We are seeking a highly skilled Senior Data Engineer to join our team and help build scalable data pipelines, integrate machine learning workflows, and optimize data platforms for actionable insights. This role plays a critical part in enabling data-driven solutions for sustainability initiatives and innovation.
Responsibilities:
- Design, implement, and optimize scalable data pipelines using SQL, Python, and PySpark for efficient data processing.
- Collaborate with data scientists to integrate machine learning models into production pipelines, optimizing for performance.
- Manage and enhance ETL workflows to ensure timely and accurate transformation of raw data into structured formats.
- Work with cloud platforms like AWS, Azure, Databricks, and Snowflake to manage and scale data infrastructure.
- Implement and maintain data orchestration tools like Apache AirFlow to automate ETL processes.
- Utilize Terraform to manage infrastructure as code for scalable cloud solutions.
- Work on data warehousing solutions to optimize storage and retrieval of data.
- Ensure strong data governance practices, including data quality, compliance, and cataloging using tools like Unity Catalog or Hive Metastore.
Primary Skills:
- Strong expertise in SQL and Python for data manipulation and pipeline creation.

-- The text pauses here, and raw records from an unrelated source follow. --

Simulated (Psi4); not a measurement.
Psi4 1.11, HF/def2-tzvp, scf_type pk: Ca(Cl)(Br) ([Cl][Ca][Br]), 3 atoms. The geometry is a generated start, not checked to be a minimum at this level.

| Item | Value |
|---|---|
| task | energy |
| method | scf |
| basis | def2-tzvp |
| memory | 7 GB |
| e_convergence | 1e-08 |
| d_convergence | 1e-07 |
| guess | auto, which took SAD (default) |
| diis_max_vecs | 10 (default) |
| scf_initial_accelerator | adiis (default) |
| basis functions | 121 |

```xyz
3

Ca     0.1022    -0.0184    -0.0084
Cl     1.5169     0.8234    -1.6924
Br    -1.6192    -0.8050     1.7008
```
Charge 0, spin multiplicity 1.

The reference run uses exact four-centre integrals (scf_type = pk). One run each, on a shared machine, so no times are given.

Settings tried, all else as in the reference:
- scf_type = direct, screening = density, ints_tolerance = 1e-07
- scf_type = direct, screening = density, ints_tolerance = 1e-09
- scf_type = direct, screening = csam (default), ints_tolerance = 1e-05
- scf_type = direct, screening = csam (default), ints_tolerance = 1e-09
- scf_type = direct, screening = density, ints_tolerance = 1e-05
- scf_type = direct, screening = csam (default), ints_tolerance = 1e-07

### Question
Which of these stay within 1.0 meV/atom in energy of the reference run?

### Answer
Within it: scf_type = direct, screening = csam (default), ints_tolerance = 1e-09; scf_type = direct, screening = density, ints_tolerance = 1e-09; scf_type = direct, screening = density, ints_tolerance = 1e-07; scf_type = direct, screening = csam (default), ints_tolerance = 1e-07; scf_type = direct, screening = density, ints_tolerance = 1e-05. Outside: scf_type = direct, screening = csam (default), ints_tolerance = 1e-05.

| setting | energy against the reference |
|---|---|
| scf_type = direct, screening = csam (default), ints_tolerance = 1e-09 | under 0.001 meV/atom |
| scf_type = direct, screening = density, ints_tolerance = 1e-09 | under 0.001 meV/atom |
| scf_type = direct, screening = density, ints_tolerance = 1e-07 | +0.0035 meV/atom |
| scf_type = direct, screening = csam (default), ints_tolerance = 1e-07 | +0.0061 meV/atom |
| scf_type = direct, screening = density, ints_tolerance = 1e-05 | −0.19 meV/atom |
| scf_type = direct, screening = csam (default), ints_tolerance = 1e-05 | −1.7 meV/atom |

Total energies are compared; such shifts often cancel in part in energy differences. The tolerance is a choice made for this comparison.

- Proficiency in PySpark and hands-on experience with ETL processes.
- Hands-on experience with cloud platforms (AWS, Azure) and big data tools like Databricks and Snowflake.
- Experience with machine learning and AI integration into data pipelines.
- Proficiency with orchestration tools like Apache AirFlow.
- Experience using Terraform for infrastructure as code.
- Expertise in data warehousing concepts and solutions